It used to be a missionary compound named "The Courtyard of the Happy Way" before the Japanese army turned it into a concentration camp, where 2,008 men, women, and children were herded together by the intruders between 1942 and 1945.
Most of the adult internees have since died, including R Jaegher, former adviser to KMT president Chiang Kai-shek, Eric Linddell, the 400-meter champion at the 1924 Olympics, and Arthur Hummel, who was the American ambassador to China in the 1980s.
All the survivors returning to Weifang were children internees at the time. Many of them brought their family members, hoping that their special experience can pass down for generations.
"I remember on August 17, 1945, the American flights came and rescued us," David said. "That was the most exciting day in my life. We were all dancing and singing, running out of the camp."
"I remember that day; we were all crazy," said 77-year-old Australian writer Joyce Bradbury. She was moved to tears when she saw the former camp building and the hundreds of middle school students lining up along the road, applauding their return.

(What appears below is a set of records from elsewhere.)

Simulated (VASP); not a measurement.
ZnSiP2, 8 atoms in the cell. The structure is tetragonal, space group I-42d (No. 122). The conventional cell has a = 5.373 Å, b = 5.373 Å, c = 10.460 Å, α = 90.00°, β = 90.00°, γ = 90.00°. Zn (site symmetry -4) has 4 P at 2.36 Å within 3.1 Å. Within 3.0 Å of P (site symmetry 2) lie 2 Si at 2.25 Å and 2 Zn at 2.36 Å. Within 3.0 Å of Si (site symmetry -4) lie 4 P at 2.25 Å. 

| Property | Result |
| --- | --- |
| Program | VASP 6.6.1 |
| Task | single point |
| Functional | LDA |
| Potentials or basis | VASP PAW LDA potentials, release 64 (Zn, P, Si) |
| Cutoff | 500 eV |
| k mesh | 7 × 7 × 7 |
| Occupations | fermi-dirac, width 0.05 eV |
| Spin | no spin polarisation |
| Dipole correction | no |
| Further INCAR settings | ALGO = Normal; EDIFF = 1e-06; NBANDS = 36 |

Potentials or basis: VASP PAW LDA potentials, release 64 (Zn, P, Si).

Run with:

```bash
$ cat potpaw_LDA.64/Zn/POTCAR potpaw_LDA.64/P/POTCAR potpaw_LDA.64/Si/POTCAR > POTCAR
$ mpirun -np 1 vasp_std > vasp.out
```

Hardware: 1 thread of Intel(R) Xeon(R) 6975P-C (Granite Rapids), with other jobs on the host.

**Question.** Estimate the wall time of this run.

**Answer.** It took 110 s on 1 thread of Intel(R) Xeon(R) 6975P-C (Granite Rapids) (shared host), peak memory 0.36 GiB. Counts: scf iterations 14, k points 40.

Joyce said she was nine when the Japanese brought her to the camp. They were crammed in small houses, given scarce food, and forced to do labor when they reached 14.
"One time a horse died and the Japanese guards let it decompose until worms grew on it and then fed us with its meat," she shuddered.
But most of the internees said the guards treated them carefully, without the savagery that they showed to the Chinese. No one knew exactly how many people died in the camp but the number was small, they said.